In the embodiment, it is possible to heat, by using the hot gas cycle 500 in the quick heating mode, the engine cooling water at a stage before the engine 10 is started. Therefore, the heating operation can be carried out by the heater core 26 using the engine cooling water as the heating source, even immediately after the passenger (the driver) gets into the vehicle.

Unlike the heat pump cycle 400 described in the first embodiment, the hot gas cycle 500 does not use the operation of the condenser device 220 for absorbing the heat from the outside air. Therefore, it is possible to heat the engine cooling water even in an extremely low outside air temperature (e.g. below minus 10 degrees C.), by radiating at the heating device 320 the heat corresponding to the work at the compressor device 210.

Other Embodiments

In the first and the second embodiment, it is possible to disuse the Rankine cycle 300 and to operate the device only in the cooling mode and the quick heating mode.

In addition, the controller 600 may use either one of the outside air temperature and the cooling water temperature, for determining whether or not to start the operation of the heat pump cycle 400 or the hot gas cycle 500. The controller 600 may use any other temperature at a different portion as a representative temperature for the device, for determining whether or not to start the operation of the heat pump cycle 400 or the hot gas cycle 500.

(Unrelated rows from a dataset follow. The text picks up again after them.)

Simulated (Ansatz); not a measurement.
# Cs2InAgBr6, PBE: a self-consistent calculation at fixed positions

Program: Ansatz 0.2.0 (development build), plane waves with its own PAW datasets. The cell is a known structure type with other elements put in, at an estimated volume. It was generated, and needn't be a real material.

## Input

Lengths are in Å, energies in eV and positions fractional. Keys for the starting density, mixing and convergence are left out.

In addition, the controller 600 may skip the steps S130 of FIG. 5 or FIG. 11 for determining whether the charge amount of the battery 11 is sufficiently high, if the charge amount of the battery 11 is always sufficiently high, independently from the amount of electric power necessary for the operation of the quick heating mode.

In addition, the water pump 22 may be kept inactive, depending on the cooling water temperature during the operation of the quick heating mode.

In addition, the heating device 320 may be provided apart from the refrigerating cycle, namely from a refrigerant passage between the compressor device 210 and the condenser device 220, if the heating of the engine 10 by the heat pump cycle 400 or the hot gas cycle 500 is of significant importance. In such a case, however, the heating of the engine 10 in the cooling & heating mode becomes impossible when the refrigerating cycle 200 is operated.

In addition, the compressor device 210 and expansion device 330 may be provided separately.

In addition, the switching valve 110 may be an ON-OFF valve opening and closing a passage at a juncture A side and a passage at a juncture B side.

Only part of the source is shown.